Trains, Planes, and Inconveniences: Part II


No Sleep, Chipotle, and Learning Something New Everyday

Written early morning June 10, Posted late night June 11

There have been so many inconveniences over the past few days. For a couple night stretch there I’d been getting 3-5 hours of sleep. (And yet, I sit here on a plane typing this at 1:30am, 8:30am Tel Aviv time. My schedule’s going to be so out of whack. I might take a nap at the Mount of Olives. Can you get kicked out of Israel? And for something like that? I probably could. (This is a blog about adventures, right?)

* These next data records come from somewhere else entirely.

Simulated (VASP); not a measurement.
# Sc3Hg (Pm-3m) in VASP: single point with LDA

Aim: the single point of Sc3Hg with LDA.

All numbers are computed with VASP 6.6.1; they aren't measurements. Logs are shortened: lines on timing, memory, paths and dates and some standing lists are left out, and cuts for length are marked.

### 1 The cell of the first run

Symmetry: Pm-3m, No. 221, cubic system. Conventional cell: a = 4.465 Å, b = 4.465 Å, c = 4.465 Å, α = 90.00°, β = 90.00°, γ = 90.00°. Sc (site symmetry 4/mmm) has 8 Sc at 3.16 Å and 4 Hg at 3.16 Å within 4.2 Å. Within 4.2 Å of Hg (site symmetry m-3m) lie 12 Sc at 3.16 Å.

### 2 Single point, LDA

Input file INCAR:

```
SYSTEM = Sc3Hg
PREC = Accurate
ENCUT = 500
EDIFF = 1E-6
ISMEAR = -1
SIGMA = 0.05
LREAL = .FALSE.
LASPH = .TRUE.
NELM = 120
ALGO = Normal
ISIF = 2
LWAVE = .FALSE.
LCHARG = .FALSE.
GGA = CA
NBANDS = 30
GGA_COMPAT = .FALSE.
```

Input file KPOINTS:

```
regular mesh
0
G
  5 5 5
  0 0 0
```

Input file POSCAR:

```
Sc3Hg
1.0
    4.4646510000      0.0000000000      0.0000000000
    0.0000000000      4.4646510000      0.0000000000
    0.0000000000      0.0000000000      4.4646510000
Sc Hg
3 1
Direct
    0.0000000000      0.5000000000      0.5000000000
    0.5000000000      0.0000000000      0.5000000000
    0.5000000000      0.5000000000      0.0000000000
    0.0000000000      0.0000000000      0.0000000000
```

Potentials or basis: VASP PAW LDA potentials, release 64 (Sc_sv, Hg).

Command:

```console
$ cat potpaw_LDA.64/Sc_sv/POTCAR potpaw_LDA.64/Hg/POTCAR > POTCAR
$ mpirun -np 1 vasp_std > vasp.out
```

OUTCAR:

I almost left my library book on the train, save for the last minute heroics of a kind stranger. I was hungry at 1 in the morning yesterday, so mom cooked hamburgers right then and there. (Home is where the midnight snacks are). I accidentally acted like a Chicago pedestrian at a Fort Wayne crosswalk, and got a stern lecture from my mother whom I had left at the sidewalk. Sitting in the airport, I realized I had packed an extra pair of clothes in my carry on as suggested…except for underwear. (Never be too quick to praise yourself. You’ve probably forgotten your situation’s equivalent of underwear). On the first flight—a blessedly brief hour and a half—there was of course a baby sitting in the row diagonal from us. Mind you, this was a tiny plane. I got on and could barely breathe for claustrophobia. I like babies, but man. Those pipes. Can you imagine a baby singing opera? That would break glass. That would break souls.

It’s 1:39am, sorry.

After making it to Philadelphia, we had a seven hour layover. Inconvenience? Yeah, but Ashlyn and I killed some time by doing everything in our power to get Chipotle. A few hours in, a security guard started mini-shouting at us to move to the next gate because ours was being shut down for cleaning and security. (For the record, if you happen to work in an airport, don’t ever say that. I mean, are they checking for bombs or dusting the windowsills? Come on now.) The biggest inconvenience of all is occurring right now, and it’s hoooouuuurs away from being over. I got tired of trying to sleep though (pun intended), pulled out my laptop, and am now documenting my whining.

Ashlyn and I have grown up doing Jesus-y things together all the time. Yay friendship. Yay Jesus.
It was a pretty funky spelling for Chipotle,                        but I fixed it.


But you know what? These “inconveniences”—from Lisa sharing the burden of her heart (See Part I), to my butt falling asleep every time I travel—all come along with serendipities as well. I need these inconveniences to know what it’s like to be free from them. Some are good—like Lisa’s—some are annoying—like my butt—and others don’t matter in the slightest. I welcome them all, though, if for no other reason than I can make jokes about them in a blog. I jest; I don’t want to seem ungrateful. I understand I’m blessed. I’m headed to the Holy Land, for Pete’s sake. If I consider these not as inconveniences but as experiences, my entire perspective changes.

Trains and planes, crying babies and back pain, rude passengers and lack of sleep only put you in bad moods if you allow them to, so don’t give them that power. Just as important is to not let those become excuses for bad moods. I read something one time (what a way to start a sentence) that I will never forget:

If you don’t want to be someone, then you pity them.

There was a man on the airport shuttle who felt compelled to swear, mock the driver, and whine about how long it was taking. It was only mildly annoying. It got to the point where my blood started to boil a little bit and I wanted to confront him. When we’re annoyed by someone or even begin to hate them, pity is often the last thing on our minds.

When this happens, ask yourself these questions:
Would I ever want to be him/her?

Would I ever want to walk in his/her shoes, act as he/she does, or talk as he/she does?

Would I ever want to live his/her life?

If the answers are a repeated “No!” then you may find yourself responding to the situation with more patience and compassion than you would otherwise. Neat little trick, aint it?

Sleep calls to me, though, and now that the fullness of my wisdom has been imparted to you, I must answer it.